For the last 100 years, our love affair with cars has had a dark side that symbolizes danger, loneliness, and helplessness. Middle-of-nowhere breakdowns, carjackings, wrecks, traffic jams, stolen radios, smog–we love our cars, but with a healthy fear.

Cars that drive themselves, using massive computer power to take rational action in milliseconds, don’t evoke the same nightmares. Especially the clean electric ones like Tesla’s, which will be driving themselves in limited ways early next year. Autonomous cars don’t panic, don’t fall asleep at the wheel, pollute less, and relieve highway traffic congestion. They’re protectors, not threats.

That means our dark, lonely highways will evolve as well. When computerized brains are driving, road highway standards need better lighting, more consistent roadway design, and better surface signage.

In the Netherlands, the government is testing glowing highway lane markers developed by industrial designer Daan Roosegaarde. Pleasing to human eyes, they’re even more vital to self-driving vehicles, which rely on a complex array of cameras to track painted lines.
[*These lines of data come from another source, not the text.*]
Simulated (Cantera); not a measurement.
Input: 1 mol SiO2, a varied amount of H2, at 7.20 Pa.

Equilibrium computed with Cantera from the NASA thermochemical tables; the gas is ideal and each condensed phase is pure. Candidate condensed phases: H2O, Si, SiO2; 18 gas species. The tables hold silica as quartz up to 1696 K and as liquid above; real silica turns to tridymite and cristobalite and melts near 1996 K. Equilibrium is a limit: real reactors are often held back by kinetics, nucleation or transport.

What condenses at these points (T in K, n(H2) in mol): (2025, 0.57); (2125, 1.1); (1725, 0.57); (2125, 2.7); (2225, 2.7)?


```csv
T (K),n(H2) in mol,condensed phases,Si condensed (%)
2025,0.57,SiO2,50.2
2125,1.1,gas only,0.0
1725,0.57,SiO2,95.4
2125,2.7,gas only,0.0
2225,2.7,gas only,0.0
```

When cars are navigating, signage begins to look different too. The Clearview typeface used on highway signs, developed by the Federal Highway Administration especially for human eyes, will become secondary. Signs will become machine readable, like barcodes or QR patterns.

LED lights are already taking over highways owing to their immense cost-savings over metal halide bulbs, turning our nighttime cities a different color. The dim orange lights that used to hover over highways are giving way to lights that shine clean laboratory white.

The transformation might happen faster than we think. Ford is considering special autonomous cars for Uber, enabling them to serve suburban areas where paying human drivers isn’t economical. Hitachi Automotive Systems and Clarion are accelerating development of an advanced driver assistance system (PDF) that incorporates technologies owned by the company, including recognition sensors, stereo cameras, and electric power train components. (Another autonomous transporter, a single-passenger robot that navigates pedestrian lanes, is also in development by Hitachi.)

We won’t have to wait 20 years for these cars to filter into the general population; they’re coming in fleets. Tractor-trailers are quickly becoming autonomous, too. The faster we build, redesign, and adapt our roadways to robotic drivers, the sooner we can finally trust our cars the way we trust trains, subways, and airplanes.

Read more about the future of transportation at Hitachi’s Social Innovation site.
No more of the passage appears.